Hamzah Sheeraz charcoal portrait Pyramids of Giza WBO title

Sheeraz At The Pyramids — Begic Showdown Is The Real Statement Fight Of 2026

Right then. Hamzah Sheeraz returns May 23 in front of the Pyramids of Giza for the WBO super middleweight title against unbeaten German Alem Begic. Make no mistake — this is the real statement fight of Sheeraz's career.

  • Sheeraz serves as chief support to Usyk versus Verhoeven at the Pyramids of Giza on May 23. The vacant WBO super middleweight title is on the line. Live on DAZN PPV.
  • Begic is 22-0 with 17 stoppages and is the WBO's number-two contender. Unfashionable name, brilliant amateur background, southpaw, and challenging for a world title for the first time.
  • It is Sheeraz's first fight back since the fifth-round demolition of Edgar Berlanga in New York last July. Luke says this is the real test, not Berlanga.

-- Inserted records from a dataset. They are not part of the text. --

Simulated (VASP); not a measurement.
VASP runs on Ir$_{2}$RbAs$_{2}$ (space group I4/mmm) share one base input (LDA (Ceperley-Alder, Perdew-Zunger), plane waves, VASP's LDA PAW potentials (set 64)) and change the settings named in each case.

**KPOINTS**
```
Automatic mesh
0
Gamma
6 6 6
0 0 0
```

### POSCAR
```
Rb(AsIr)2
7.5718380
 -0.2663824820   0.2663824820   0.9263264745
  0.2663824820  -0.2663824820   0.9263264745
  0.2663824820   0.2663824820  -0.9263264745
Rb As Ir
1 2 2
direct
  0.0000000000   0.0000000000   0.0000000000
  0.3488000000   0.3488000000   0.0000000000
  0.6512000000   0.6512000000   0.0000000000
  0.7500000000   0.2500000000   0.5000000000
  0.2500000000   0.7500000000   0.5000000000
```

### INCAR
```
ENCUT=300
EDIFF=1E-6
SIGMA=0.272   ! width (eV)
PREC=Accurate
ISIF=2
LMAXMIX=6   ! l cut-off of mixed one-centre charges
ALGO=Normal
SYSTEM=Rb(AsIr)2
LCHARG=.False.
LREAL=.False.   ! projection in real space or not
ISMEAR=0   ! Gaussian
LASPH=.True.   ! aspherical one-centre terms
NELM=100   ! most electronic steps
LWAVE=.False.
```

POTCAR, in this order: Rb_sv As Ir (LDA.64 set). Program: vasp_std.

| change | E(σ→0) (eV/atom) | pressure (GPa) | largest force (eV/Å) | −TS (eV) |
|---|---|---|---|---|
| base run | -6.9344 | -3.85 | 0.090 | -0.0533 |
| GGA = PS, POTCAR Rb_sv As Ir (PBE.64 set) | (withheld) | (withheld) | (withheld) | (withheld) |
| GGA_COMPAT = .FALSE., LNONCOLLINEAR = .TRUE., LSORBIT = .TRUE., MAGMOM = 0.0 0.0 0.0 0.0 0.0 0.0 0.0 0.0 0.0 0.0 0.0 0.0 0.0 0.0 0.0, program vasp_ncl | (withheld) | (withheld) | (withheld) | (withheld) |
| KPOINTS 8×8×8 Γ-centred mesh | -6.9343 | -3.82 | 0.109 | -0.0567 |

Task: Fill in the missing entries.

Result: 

Right then. The Usyk versus Verhoeven spectacle at the Pyramids of Giza on May 23 has been billed as Glory in Giza, and the main event has done all the eyeball-grabbing. But for those of us properly tracking British boxing, the chief support is the fight that actually matters. Hamzah Sheeraz against unbeaten German Alem Begic for the vacant WBO super middleweight title is the real statement night for the Ilford man.

The Berlanga Fight Was Not The Test

Let's not beat around the bush — when Sheeraz stopped Edgar Berlanga inside five rounds at Madison Square Garden last July, half the noise around it was deserved and half was the tide rising on a fighter the Berlanga side had been ducking. It was a brilliant performance, no mistake — the work to the body, the timing on the right hand, the composure when Berlanga briefly came back at him in the third. But Berlanga had been picked apart by Canelo, and the levels above him were always going to be a question.

Begic is a different animal entirely. Unbeaten 22-0, seventeen stoppages, southpaw, technically excellent, and a hugely accomplished amateur out of the German national programme. He is the WBO's number-two contender and he has earned this shot the long way round. He is also fresh, hungry, and challenging for a world title for the first time. That kind of fighter, on that kind of platform, walks in fearless.

Why The Pyramids Card Suits Sheeraz

The DAZN PPV platform, the global eyeballs that will tune in for Usyk versus Verhoeven, the absolute spectacle of fighting in front of the Pyramids of Giza — this is exactly the launchpad Sheeraz needs. He failed in his one previous world title shot at middleweight against Carlos Adames, drew a fight he should have won. Then he moved up, demolished Austin Williams and Berlanga, and now he gets a vacant strap on a stage where literally everyone in the sport is watching.

Make no mistake, this is the kind of moment that announces a fighter on the world stage. Win convincingly against a respected unbeaten challenger and Sheeraz walks out of Egypt as a serious player at 168 — squarely in the conversation for Canelo's September fight, in the unification mix with Christian Mbilli, and one of the few super middleweights that any major broadcaster would build a card around.

The Stylistic Read

The southpaw question matters. Sheeraz is a long, rangy orthodox who lives off the jab and the straight right hand. Against southpaws he has had to recalibrate — the Adames fight earlier in his career was a wake-up. Begic is going to want to fight on the outside, work the right hand, and use his feet to stay off the right hand of the Brit. If he gets caught on the way in, he is gone — Sheeraz has heavy hands and the punch placement is class. But if Begic boxes smart for nine or ten rounds, this becomes a tactical fight.

I am picking Sheeraz mid-rounds — call it round seven or eight — once the body work piles up and Begic's feet start to slow. The German is good but he has not been in deep waters in the way Sheeraz has. Madison Square Garden teaches you something. The Pyramids of Giza will teach you something else again. Sheeraz at his best is a level above this. He just needs to show it.

The Bigger Picture

If Sheeraz wins this and looks brilliant, the floodgates open. Canelo's September Riyadh date is still hunting an opponent, and the names being floated are Mbilli, Sheeraz, and a couple of long shots. A spectacular WBO title win at the Pyramids puts him squarely in that conversation. Jack Catterall is also fighting for a world title on the same card, which makes Glory in Giza a properly meaningful night for British boxing — two world champions if everything lands.

May 23 is going to be brilliant. Forget the kickboxer in the main event for a minute. The fight that actually moves the British boxing needle is the chief support. Sheeraz has waited his whole career for this moment. The Pyramids are the right backdrop. The opponent is the right test. Get the round seven stoppage and the world is his.